The invention of Robert Fulton’s steamboat in 1807 is one of the defining moments in American history, which held ramifications for many states, Arkansas included.
A current online exhibit exploring the steamboat’s influence on Arkansas culminates with a day-long educational symposium set for Nov. 5 at the Arkansas Studies Institute building. The event is free and open to the public.
The exhibit and symposium, “As much as the water: How steamboats shaped Arkansas”, are projects hosted by the University of Arkansas at Little Rock Center for Arkansas History and Culture (CAHC) in partnership with the Arts & Science Center for Southeast Arkansas.
Among the featured symposium panelists are former U.S. Congressman Vic Snyder, who is serving on a panel discussing maritime policy and technology, as well as UALR History Professor Carl Moneyhon, who is contributing to the discussion on the transportation roles of steamboats.
Other scheduled guests include documentary film producer Mike Marshall, who will contribute to the discussion of the explosion of the Sultana, near Marion, Ark., in 1865.
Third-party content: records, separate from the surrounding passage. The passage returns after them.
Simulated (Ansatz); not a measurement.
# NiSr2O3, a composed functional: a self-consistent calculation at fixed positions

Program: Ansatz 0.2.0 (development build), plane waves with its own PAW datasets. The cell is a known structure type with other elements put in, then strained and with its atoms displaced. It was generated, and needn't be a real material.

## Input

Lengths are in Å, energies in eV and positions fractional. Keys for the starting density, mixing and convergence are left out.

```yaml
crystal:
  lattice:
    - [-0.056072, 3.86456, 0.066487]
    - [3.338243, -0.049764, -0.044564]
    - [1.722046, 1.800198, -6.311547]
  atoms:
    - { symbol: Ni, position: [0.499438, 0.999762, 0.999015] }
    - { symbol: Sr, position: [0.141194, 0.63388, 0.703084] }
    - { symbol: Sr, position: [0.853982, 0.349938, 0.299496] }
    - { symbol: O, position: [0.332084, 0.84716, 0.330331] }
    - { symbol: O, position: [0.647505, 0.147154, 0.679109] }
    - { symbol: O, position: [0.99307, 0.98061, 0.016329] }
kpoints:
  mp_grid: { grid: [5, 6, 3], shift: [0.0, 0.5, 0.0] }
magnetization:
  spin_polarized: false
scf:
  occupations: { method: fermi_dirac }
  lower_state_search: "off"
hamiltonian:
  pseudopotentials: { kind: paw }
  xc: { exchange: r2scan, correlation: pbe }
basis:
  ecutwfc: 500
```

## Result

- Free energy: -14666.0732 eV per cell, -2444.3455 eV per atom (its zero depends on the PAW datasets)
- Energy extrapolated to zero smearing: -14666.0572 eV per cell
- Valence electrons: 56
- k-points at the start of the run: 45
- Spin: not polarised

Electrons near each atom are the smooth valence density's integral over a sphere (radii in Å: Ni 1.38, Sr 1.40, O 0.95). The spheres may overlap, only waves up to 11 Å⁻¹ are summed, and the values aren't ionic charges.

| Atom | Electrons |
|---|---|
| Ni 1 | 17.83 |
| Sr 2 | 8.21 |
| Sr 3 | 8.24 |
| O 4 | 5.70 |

The explosion killed 1,800 people, surpassing the death toll of the Titanic by 300, earning its spot among the worst maritime disasters in U.S. history. Most Americans weren’t aware of the disaster because the media’s attention was on the April 14 assassination of President Lincoln and the manhunt for his killer.
Until it was surpassed by the railroad as the primary means of transportation after the Civil War, steamboats were a vital American resource, according to Deborah Baldwin, associate provost of collections and archives.
“The goal of the symposium is to not only educate audiences about the role steamboats played during the Civil War, but to also speak to the wider role of economic, cultural, and historical development along the Mississippi River,” said Baldwin.
The virtual exhibit features historic documents, photographs, and works of art depicting steamboats with the intent of examining the heritage of steamboats and their profound effect on the history and culture of Arkansas.
Embedded within the exhibit are web pages with lesson plans and other educational materials for teachers. The materials are designed to meet requirements of state social studies frameworks.
The Arkansas Humanities Council and the National Endowment for the Humanities awarded the center a $13,876 grant to develop the exhibit and the related educational symposium.